[Databionic-ESOM-User] Re: Parameter Selection for ESOM

SourceForge Headquarters 225 Broadway Suite 1600 San Diego, CA 92101 +1 (858) 422-6466

Hi Michael,

let me just add a few comments to what Mario said.

- you don't neccessarily need more neurons than data points. it all
depends on the view on your data that you want to have. first off, ESOM
need to be large, otherwise they would be k-Means SOM where one neuron
is one cluster. Large starts somewhere > 1000, we hardly ever go below
50x82=4100 (~4096=64x64 what we used before we found out about
rectangular maps). with small dataset you will have enough room on the
map to see cluster structure (if there is any) _and_ inner cluster
relations. the more data you have, the less room there will be and data
points are placed on top of each other. you will still see the global
structure, but less details. enlargening the map will help, but slow
down the training of course. i would always start with the default size
and go larger if it seems neccessary based on the result. i have also
successfully used sampling on a large (30K) dataset. i trained 50x82
maps on a 3K sample, identified clusters with the class mask tool, and
used the classification mode to transfer the result to the complete data.
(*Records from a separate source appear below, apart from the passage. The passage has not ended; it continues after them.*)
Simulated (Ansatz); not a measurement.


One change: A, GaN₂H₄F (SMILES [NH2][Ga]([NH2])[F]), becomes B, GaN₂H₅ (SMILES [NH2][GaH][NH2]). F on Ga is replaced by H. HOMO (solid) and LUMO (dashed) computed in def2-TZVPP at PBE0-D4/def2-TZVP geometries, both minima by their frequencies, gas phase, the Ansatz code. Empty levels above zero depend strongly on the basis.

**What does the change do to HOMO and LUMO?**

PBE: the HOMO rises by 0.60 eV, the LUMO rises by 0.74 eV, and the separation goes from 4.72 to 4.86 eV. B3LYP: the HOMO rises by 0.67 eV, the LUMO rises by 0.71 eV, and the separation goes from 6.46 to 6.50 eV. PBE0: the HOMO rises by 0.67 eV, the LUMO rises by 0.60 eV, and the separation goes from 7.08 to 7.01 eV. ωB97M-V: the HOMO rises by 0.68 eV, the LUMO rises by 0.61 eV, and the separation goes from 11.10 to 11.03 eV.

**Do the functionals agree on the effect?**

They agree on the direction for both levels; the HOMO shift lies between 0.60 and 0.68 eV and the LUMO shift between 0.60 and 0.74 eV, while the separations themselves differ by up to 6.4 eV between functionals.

- start radius: like mario said about half the smaller grid size. a too
large value will 'waste' the early training episodes, because almost the
whole map will be pulled back and forth by the updates. what you want is
to have part of the map pulled towards a cluster by the updates of the
corresponding data points and other parts towards other clusters. if you
start with too small a radius, there is a danger of 'loosing' neurons
that will nevery be pulled anywhere and keep their random values from
the initialization.

and even though you didn't ask, but someone else might soon:

- end radius: small (=1) if you want a lot of detail, a little larger to
concentrate on coarser sturctures.

- episodes: the number of training episodes isn't closely related to the
choice of the other parameters. in some publications several thousand
training episodes are mentioned. this is a complete waste of computing
power. somewhere between 20 and 50 should provide a slow enough cooling
of the parameters.

the toy examples like hepta are a good starting point to explore the
behaviour of ESOM given different parameter settings. you do have to
make some extreme choices, however, to really not make it work. we
consider it fairly robust w.r.t. the parameters from our long year
experiences.

please note the technichal report, that covers some of the above
questions, but with a less hands-on tough:

[Ultsch 2005b] Ultsch, A., Moerchen, F.: ESOM-Maps: tools for
clustering, visualization, and classification with Emergent SOM,
Technical Report Dept. of Mathematics and Computer Science, University
of Marburg, Germany, No. 46, (2005)
http://www.mathematik.uni-marburg.de/~databionics/downloads/papers/ultsch05esom.pdf

bye
fabian

p.s. Michael did reply to the list, only a sf filter sent it to the list
admin (me) for approval first.